Saturday, April 05, 2008

Resurrection of Franklin Baptist Church

I’ve gotten tangled up again in Church-o-mania --- not theology (too destructive) --- but appreciation for the structures our forbears built to speak about their hopes and convictions --- expressing faith architecturally. Sometimes to the greater glory of God and sometimes to the greater glory of themselves.

Iowa is blessed with many survivals, some grand and others not --- and they can restore faith in the power of harmonious design.

I blame some of this new church tangle on Simon Knott, whose “Churches of East Anglia” Web site (also linked under “Anglophilia” at left), offers a chance to visit with him every Anglican and Roman Catholic church in England's Suffolk and Norfolk, depending upon which option you choose. I’ve spent way too many hours doing that.

Fair warning, though, Simon is Roman Catholic --- and therefore sometimes cranky about the Anglicans who, courtesy of Henry XIII, wrested every Roman church in England from the old faith and rebranded them Church of England. He is more justifiably incensed at later English protestants who set out to excise all traces of the old faith, shattering virtually every medieval bit of glass in the country , defacing the saints, dewinging the angels --- and in general behaving very badly.

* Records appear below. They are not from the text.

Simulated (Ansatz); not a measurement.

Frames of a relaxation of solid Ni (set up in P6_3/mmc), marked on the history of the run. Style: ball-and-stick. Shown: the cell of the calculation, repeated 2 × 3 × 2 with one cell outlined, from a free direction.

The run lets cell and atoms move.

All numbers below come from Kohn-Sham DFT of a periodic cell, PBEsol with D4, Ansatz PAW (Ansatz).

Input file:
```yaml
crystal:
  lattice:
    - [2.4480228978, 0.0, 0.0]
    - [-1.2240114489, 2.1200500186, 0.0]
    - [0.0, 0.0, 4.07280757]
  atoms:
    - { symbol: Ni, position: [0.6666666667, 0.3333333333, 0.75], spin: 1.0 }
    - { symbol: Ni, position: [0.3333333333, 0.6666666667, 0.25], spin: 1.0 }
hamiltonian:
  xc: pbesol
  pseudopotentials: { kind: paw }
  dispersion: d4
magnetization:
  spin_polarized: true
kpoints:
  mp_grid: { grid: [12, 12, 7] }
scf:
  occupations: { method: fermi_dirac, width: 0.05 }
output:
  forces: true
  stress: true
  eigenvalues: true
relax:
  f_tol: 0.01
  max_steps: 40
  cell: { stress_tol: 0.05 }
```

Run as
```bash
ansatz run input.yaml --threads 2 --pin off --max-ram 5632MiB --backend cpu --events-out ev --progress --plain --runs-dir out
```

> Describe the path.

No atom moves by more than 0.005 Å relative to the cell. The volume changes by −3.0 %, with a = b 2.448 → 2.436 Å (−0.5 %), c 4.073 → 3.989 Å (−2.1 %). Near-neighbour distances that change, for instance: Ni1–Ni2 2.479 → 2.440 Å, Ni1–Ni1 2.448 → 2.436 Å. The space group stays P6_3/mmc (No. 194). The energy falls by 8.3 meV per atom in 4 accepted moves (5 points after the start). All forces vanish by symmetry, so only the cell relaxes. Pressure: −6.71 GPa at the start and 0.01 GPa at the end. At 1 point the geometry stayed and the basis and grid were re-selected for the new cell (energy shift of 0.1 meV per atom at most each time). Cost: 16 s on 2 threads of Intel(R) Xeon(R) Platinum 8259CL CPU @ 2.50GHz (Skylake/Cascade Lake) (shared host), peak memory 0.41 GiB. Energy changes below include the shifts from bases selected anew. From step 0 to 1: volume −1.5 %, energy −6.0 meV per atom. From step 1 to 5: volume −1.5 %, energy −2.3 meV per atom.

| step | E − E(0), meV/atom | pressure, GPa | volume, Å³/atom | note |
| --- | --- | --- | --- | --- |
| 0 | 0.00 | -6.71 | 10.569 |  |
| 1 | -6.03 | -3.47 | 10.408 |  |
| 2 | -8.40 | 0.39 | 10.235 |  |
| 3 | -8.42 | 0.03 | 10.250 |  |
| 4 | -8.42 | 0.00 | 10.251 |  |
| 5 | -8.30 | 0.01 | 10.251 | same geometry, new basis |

In Iowa, rural churches especially are endangered as population declines, expenses mount and vandalism increases. Only five are left in Lucas County --- Center Community, Norwood United Methodist, Goshen Baptist, Pleasant Prairie United Methodist (a newer building that replaced an older one) and Bethel United Methodist, which I believe is no longer used although that’s a fairly recent development. None is grand although each reflects the resources and worship practices of the congregation that built it. They come by their simplicity honestly.

But the most common fate of small rural church buildings has been this: Congregation disbands, but cannot bear to tear its building down; the church deteriorates and is vandalized; the building finally is burned or bulldozed when it becomes a hazard.

There are exceptions, however; and I happened upon one of those a couple of years ago in southwest Appanoose County, southeast of Seymour, while looking for the grave of a young man named Albert B. Crouch, who had been killed in Vietnam on the 18th of May 1970, 19 days after he had arrived there.

That took me to Livingson, the ghost town where he is buried; and to the beautifully restored Franklin Baptist Church. This simple church was built in 1881 within the old village of Livingson atop a hill looking down on the cemetery. Extensively remodeled in 1960, it had lost among other things its bell tower and original siding --- and as the years passed it became increasingly endangered.

What happened next is remarkable.

The Historic Livingston Foundation was organized in 2003 by members of the Livingston Cemetery Association, Franklin Township trustees and others to conserve the history of the village and restore the church. They replaced the building’s foundation, installed cedar siding and cedar shingles and built and installed a new bell tower and bell. Now, restoration of the interior is in progress and the goal is to create a living, breathing building that once again can serve its community.

The foundation, which has an excellent Web site here, also hopes to move a one-room schoolhouse to the site and restore it and to construct a museum. Wow!

So thanks to the Historic Livingston Foundation, Franklin Baptist Church still is with us --- standing in for hundreds of other rural churches that have fallen, reminding us of what was and what still is possible.

To reach Livingston from Corydon, drive east on Highway 2 through Promise City to the Seymour turnoff a mile east. From Seymour, drive four miles east on (paved) County Road J46, then turn south onto 135th Avenue (gravel) and drive four more miles.